James Clemmy
(February – March 1839)
In common with many areas of the country, infant mortality in 19th century Settle was very high — one in five infants didn’t reach the age of five. Twice as many illegitimate infants died as legitimate babies. This may have been because their mothers tended to be young, poor and inexperienced. Some illegitimate children were unwanted and so were deliberately uncared for, or worse.
Poor little James has the dubious honour of being the first child to be buried in the Holy Ascension graveyard after it opened in January 1839. He was baptised on 28th February and buried on 2nd March. James was interred in an area dedicated to infant burials.

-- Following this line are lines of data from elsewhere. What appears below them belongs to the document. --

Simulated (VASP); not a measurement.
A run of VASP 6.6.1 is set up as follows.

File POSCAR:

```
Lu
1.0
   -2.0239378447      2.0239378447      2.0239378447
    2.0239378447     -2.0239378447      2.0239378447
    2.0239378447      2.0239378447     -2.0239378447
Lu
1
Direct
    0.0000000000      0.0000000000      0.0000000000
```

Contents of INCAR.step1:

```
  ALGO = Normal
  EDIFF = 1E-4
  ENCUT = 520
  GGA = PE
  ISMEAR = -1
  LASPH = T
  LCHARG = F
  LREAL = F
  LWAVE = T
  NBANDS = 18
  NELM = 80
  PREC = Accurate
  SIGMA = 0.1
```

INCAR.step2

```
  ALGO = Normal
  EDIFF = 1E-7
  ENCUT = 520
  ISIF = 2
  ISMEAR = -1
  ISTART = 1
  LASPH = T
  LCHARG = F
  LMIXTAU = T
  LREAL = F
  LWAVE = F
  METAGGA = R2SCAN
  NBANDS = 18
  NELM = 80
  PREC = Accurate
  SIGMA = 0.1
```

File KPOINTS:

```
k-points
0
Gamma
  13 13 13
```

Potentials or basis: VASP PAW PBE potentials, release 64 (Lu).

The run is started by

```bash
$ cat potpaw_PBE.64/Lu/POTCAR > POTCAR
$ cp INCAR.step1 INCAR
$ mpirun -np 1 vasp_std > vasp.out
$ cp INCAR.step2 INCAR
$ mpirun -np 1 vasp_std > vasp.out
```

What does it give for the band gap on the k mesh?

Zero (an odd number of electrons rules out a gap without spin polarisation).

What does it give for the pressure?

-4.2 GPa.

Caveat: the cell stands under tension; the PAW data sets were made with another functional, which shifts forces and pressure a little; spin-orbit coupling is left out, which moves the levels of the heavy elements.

James’s mother, Judith Clemmy, was originally from Garsdale. Judith was born in 1819, but her father, Arthur, died when she was just five. Her widowed mother Mary had several illegitimate children after that, but disappears from the records by the 1841 census. In this census, Judith, then aged 21, was living with four younger sisters, a brother and a 3 year old infant in Otley, and was working in a cotton mill. There weren’t many options for orphaned children, so it’s likely that Judith and her siblings came to Settle to try to find work, and it was there that she had James.
Fortunately, Judith’s luck turned around. In 1846, she married Tim Metcalfe, a farmer, and she gave him two sons, Arthur (named after her father) and William. They lived near Harrogate. Despite the problems of her early years, Judith lived to the age of 63.